Speaking at The Open Forum webinar on December 9 on the topic ‘Melting of Himalayan Glacier: Is it a global crisis at tipping point?’ Dr Martin A. Mills, Director, Scottish Centre for Himalayan Research informed that, “we have missed the boat on this one.”

The other speaker at the webinar Joydeep Gupta, South Asia Director of The Third Pole further said, “the Himalayas are warming faster than the global average.” He is of the opinion that this process is “irreversible.”

Gupta added that “Once these glaciers have lost enough ice then all scientists tell us that we will start seeing water shortage… quarter of the world’s population is dependent on these waters, so it matters,” emphasised Gupta.

Consisting of largest concentration of frozen water on Earth after North and South Pole, the Himalayas are also known as The Third Pole.

The Himalayan glaciers have lost quarter of its ice in the last four decades. Rise in temperatures is melting glaciers and pollution is making it worse.

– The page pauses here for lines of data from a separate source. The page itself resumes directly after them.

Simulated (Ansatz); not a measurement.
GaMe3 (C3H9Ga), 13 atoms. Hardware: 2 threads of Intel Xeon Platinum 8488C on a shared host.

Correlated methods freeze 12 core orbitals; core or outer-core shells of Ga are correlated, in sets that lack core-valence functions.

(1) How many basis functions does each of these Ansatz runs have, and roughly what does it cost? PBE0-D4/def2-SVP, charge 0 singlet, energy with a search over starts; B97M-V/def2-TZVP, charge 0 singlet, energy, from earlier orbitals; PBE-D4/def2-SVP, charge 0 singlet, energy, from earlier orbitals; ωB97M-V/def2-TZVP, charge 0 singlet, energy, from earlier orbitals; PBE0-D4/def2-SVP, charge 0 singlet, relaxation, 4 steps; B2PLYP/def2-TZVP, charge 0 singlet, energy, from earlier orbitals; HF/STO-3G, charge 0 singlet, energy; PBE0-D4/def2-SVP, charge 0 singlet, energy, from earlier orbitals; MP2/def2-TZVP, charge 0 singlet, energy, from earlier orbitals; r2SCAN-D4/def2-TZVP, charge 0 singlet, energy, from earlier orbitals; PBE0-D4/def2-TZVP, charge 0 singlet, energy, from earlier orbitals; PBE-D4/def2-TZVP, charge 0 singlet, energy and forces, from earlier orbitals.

The Himalayas and the Tibetan Plateau are a vital source of water to approximately 2 billion people apart from livelihood to millions living in the region. Flash floods in the Uttarakhand region of India in February 2021 to the increased flooding of the Brahmaputra, are extreme events that seem to be coming faster every year.

Not only India but the situation impacts people of Pakistan, China including Tibet, Nepal, Bhutan Afghanistan, Bangladesh and eventually the world.

Calling the situation with the Himalayas, “profoundly depressing,” Dr Mills, who is informed by the report that his centre published in January 2021 that examined the works of 900 scientists over two years, believes that there is not much that can be done in our lifetimes or that of our children but if action is taken in time our great-grand children might reap the benefits.

Attempting to bring some hope along with need for urgent action the third panelist on the webinar Jennifer Tollmann, Senior Policy Advisor for Climate Diplomacy and Geopolitics, E3G said, “we might have passed the tipping point, but we don’t want to add many other tipping points.”

Accepting the complications that geo-political positions and conflicts that the region brings, Jennifer suggested, “In the same way that we have an Arctic Council, we need a Himalayan council at National Security level where these countries have to deal with the fact that they have very different interest and all these interests are at risk with this tipping point being breached and how are they going to co-operate on that.”

It is of course easier said than done specially in a “region that is fraught with geo-political tensions between the likes of Pakistan-India and China.

A video question sent by Denche Palmo from Tibet Policy, raised the concern that when the human rights abuses in Tibetan, Xinjang and Hong-Kong is not acknowledged by China then, “How can climate activists from Tibet make their voice heard?”

Tibet being a region that is gravely affected by this crisis.

Tollmann thus suggested that to handle the complex climate crisis of such a conflict-stricken region, national security advisors of the countries should get involved.

Climate diplomacy has a crucial role to play. Owning to such contentious situation, scientists are unable to acquire exact satellite images of the region. In the absence of such information planning mitigation and adaptation policies becomes a far bigger challenge than it should be.

Third Pole has half the world’s population sitting at their doorsteps. To address the crisis of a region as a whole which is “undergoing a complete ecosystem shift,” requires collective efforts.

Even if the faster melting of the Himalayan glaciers cannot be reversed, at least one can endeavour to stop making it worse.

The webinar was moderated by Lucy Siegel, an eminent broadcast journalist and author who specialises in environment and nature.